Carousing is a default downtime activity for many characters. Between adventures, who doesn’t want to relax with a few drinks and a group of friends at a tavern?
Resources. Carousing covers a workweek of fine food, strong drink, and socializing. A character can attempt to carouse among lower-, middle-, or upper-class folk. A character can carouse with the lower class for 10 gp to cover expenses, or 50 gp for the middle class. Carousing with the upper class requires 250 gp for the workweek and access to the local nobility.
A character with the noble background can mingle with the upper class, but other characters can do so only if you judge that the character has made sufficient contacts. Alternatively, a character might use a disguise kit and the Deception skill to pass as a noble visiting from a distant city.
Resolution. After a workweek of carousing, a character stands to make contacts within the selected social class. The character makes a Charisma (Persuasion) check using the Carousing table.
Carousing
Check Total | Result |
1–5 | Character has made a hostile contact. |
6–10 | Character has made no new contacts. |
11–15 | Character has made an allied contact. |
16–20 | Character has made two allied contacts. |
21+ | Character has made three allied contacts. |
Contacts are NPCs who now share a bond with the character. Each one either owes the character a favor or has some reason to bear a grudge. A hostile contact works against the character, placing obstacles but stopping short of committing a crime or a violent act. Allied contacts are friends who will render aid to the character, but not at the risk of their lives.
Lower-class contacts include criminals, laborers, mercenaries, the town guard, and any other folk who normally frequent the cheapest taverns in town.
Middle-class contacts include guild members, spellcasters, town officials, and other folk who frequent well-kept establishments.
Upper-class contacts are nobles and their personal servants. Carousing with such folk covers formal banquets, state dinners, and the like.

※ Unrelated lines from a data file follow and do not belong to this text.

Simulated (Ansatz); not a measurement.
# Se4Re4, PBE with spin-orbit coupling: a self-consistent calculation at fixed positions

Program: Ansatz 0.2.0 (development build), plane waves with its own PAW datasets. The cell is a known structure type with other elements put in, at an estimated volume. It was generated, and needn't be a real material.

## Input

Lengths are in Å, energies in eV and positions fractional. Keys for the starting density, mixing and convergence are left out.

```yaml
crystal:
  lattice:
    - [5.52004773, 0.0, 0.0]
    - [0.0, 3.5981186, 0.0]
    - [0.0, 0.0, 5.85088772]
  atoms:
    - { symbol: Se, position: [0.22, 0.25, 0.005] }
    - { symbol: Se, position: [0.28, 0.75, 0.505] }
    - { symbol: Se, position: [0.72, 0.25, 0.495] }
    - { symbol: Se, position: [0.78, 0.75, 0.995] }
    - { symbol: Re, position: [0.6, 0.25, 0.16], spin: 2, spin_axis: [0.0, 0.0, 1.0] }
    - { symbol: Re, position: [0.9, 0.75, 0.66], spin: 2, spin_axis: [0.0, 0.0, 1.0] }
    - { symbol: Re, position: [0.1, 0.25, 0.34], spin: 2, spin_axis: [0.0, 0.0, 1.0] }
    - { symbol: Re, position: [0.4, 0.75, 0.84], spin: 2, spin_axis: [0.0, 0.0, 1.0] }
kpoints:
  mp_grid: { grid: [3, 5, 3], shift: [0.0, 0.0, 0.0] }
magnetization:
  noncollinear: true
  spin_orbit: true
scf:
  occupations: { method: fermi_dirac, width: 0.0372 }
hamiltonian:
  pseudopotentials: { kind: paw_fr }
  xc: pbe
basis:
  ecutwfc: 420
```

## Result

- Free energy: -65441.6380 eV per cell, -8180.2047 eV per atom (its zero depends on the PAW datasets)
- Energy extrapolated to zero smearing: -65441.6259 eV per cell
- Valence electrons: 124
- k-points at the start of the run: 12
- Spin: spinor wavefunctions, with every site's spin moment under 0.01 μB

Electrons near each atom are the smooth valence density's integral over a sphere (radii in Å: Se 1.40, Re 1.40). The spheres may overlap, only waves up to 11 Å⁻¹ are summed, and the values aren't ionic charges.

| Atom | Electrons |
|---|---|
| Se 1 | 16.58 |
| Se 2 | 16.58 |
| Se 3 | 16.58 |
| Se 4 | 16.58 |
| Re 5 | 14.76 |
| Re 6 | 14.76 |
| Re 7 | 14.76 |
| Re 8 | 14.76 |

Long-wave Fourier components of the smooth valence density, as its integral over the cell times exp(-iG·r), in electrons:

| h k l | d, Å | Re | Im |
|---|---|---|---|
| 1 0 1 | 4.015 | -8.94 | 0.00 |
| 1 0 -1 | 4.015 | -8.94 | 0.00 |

Once a contact has helped or hindered a character, the character needs to carouse again to get back into the NPC’s good graces. A contact provides help once, not help for life. The contact remains friendly, which can influence roleplaying and how the characters interact with them, but doesn’t come with a guarantee of help.
You can assign specific NPCs as contacts. You might decide that the barkeep at the Wretched Gorgon and a guard stationed at the western gate are the character’s allied contacts. Assigning specific NPCs gives the players concrete options. It brings the campaign to life and seeds the area with NPCs that the characters care about. On the other hand, it can prove difficult to track and might render a contact useless if that character doesn’t come into play.
Alternatively, you can allow the player to make an NPC into a contact on the spot, after carousing. When the characters are in the area in which they caroused, a player can expend an allied contact and designate an NPC they meet as a contact, assuming the NPC is of the correct social class based on how the character caroused. The player should provide a reasonable explanation for this relationship and work it into the game.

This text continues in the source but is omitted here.